Radio host Michael Feldman bones up on Lawrence

Ask radio quizmaster Michael Feldman “Whad’ya know about Lawrence?” and his responses reveal the answer: very little.

“You have an electric chair there,” he says.

Uh, no.

“Livermore is there  the laboratory,” he says.

Uh, no.

When hints are dropped about Lawrence’s ties to the Civil War and William Quantrill’s raid, he replies, “Yeah, but I heard the story from the Missouri side.”

With Michael Feldman, veteran host of Public Radio International’s “Whad’ya Know?,” one is never sure if he’s playing it straight or pulling your leg. It’s a trait that has allowed Feldman to make a living for 17 years with a weekly radio show that combines live music and audience and telephone call-in participation.

The show is carried by about 320 stations across the nation.

“We’ve been on long enough to carve out an audience for ourselves,” he says. “We’re audience-friendly.”

Feldman and his merry band of tricksters  announcer Jim Packard, pianist John Thulin, bassist Jeff Hamann and drummer Clyde Stubblefield  will set up shop Saturday morning in the Lied Center and broadcast their show live from its performance hall. The pre-show will start at 9:30 a.m.; the broadcast will be from 10 a.m. to noon.

Feldman says he writes his own material. An assistant, however, researches every imaginable topic  from apples to astrophysics  and provides him with “reams of information” that he uses to create his quizzes and monologues.

While the weekly shows are largely impromptu, Feldman says he crams for his road shows by reading up on the cities in which he will appear. The packets on Lawrence that were prepared by his research assistant remained unopened as of Tuesday.

“We go on the road eight times a year,” he says, adding that this year he’s played “Chicago, Two Falls, S.D., Youngstown, Ohio, and I sort of black out after that.”

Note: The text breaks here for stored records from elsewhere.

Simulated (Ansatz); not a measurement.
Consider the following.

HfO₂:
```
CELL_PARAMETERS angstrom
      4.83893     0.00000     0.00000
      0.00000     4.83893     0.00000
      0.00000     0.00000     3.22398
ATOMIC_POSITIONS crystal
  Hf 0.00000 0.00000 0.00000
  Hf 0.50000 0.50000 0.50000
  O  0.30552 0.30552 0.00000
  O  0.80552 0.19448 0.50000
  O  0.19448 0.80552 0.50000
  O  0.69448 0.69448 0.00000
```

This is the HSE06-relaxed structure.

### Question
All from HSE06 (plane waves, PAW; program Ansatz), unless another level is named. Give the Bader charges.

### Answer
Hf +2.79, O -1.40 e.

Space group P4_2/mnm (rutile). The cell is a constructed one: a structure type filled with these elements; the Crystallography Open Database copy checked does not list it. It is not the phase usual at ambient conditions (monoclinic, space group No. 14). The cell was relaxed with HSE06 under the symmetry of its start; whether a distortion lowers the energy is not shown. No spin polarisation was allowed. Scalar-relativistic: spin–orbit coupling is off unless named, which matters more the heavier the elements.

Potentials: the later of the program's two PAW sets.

Feldman graduated from the University of Wisconsin in 1970 with an English degree and worked as an English teacher and cab driver before settling down with the radio show. After nearly two decades, nothing seems to rattle him once the microphones are turned on.

“No one’s given birth (during the show). We had one woman in labor,” he says. “And we had people who should have been at their wedding. They were getting married that morning  it was the groom (in the audience). The bride was not a fan.”

He also remembers the time a fire alarm sounded in the middle of a live broadcast. Feldman found himself in a quandary: Should he stop the program and shoo his audience out of the venue, or go on with the show?

“I locked the doors,” he says, adding that he was glad it turned out to be a false alarm.

When a contestant gives a mindless answer or tries to upstage him, Feldman just takes it in stride.

“It’s just radio. I just try to move things along,” he says. “Occasionally I have someone who is taking shots at me  or (worse), is being funnier that I am.”

Outside of the broadcast, Feldman’s life centers on his wife and two daughters. Tuesday afternoon he was taking his 8-year-old daughter to the movie “Hey Arnold! The Movie.”

Feldman has written several books, including “Whad’ya Know?” “Whad’ya Knowledge,” “Thanks for the Memos” and “Wisconsin Curiosities.” He has released recordings of the broadcast, the latest CD being “Road Kill,” and is working on a card game version of the show.